Sharing the steps to make Hive UDF/UDAF/UDTF to work natively with SparkSQL
1- Open spark-shell with hive udf jar as parameter:
spark-shell --jars path-to-your-hive-udf.jar
2- From spark-shell, open declare hive context and create functions
val sqlContext = new org.apache.spark.sql.hive.HiveContext(sc);
sqlContext.sql("""create temporary function balance as 'com.github.gbraccialli.hive.udf.BalanceFromRechargesAndOrders'""");
3- From spark-shell, use your UDFs directly in SparkSQL:
create table recharges_with_balance_array as
balance(orders,'date_order', 'order_value', reseller_id, date_recharge, phone_credit_value) as balance
PS: I found some issues using UDTFs with spark 1.3, which was fixed on spark 1.4.1. I tested all, UDF, UDAF and UDTF, all of them worked properly, same sql statements and same results.
@Guilherme Braccialli thanks for trying this. I am just starting with my Spark journey, but it seems that any time I try to do in zeppelin or jyputer i keep hitting different issues, I guess I should just stick with CLI for now. I will give demo's in zeppelin @ customer sites but will know the limitations of the product for now.
@Guilherme Braccialli Just tried your posted steps, everything worked great. Had problems doing mvn build using ur repo, but thats not an issue for me. I have the template idea, how to interact with hive and spark. Thanks for the post, very useful!
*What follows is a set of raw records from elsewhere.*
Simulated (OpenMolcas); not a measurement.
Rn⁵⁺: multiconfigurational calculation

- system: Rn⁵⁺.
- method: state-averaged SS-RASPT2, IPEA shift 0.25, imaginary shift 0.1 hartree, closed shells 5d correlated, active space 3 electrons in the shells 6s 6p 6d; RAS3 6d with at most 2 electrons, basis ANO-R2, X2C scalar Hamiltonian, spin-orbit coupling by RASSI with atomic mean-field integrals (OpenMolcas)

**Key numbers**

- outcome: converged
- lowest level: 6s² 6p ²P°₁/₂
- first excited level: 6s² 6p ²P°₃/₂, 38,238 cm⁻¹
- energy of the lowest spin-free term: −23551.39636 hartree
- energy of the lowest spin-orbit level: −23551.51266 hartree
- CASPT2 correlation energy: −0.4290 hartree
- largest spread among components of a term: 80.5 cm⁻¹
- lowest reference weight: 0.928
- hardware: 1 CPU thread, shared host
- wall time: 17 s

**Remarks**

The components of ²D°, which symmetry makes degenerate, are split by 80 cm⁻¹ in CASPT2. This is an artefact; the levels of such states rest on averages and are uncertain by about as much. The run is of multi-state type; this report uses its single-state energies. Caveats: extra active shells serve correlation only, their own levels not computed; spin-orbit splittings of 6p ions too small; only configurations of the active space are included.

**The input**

well , i tried create temporary function in beeline , and failed ; and create function, the function was created , and can be desc function. but , when i accessing it , it show can not find the function . so , do you have the same problem. I'm trying to let everyone connected to my thriftserver to have access to udf that I deployed. do you have any suggestions?
Hi @Guilherme Braccialli, so you did not run into this issue?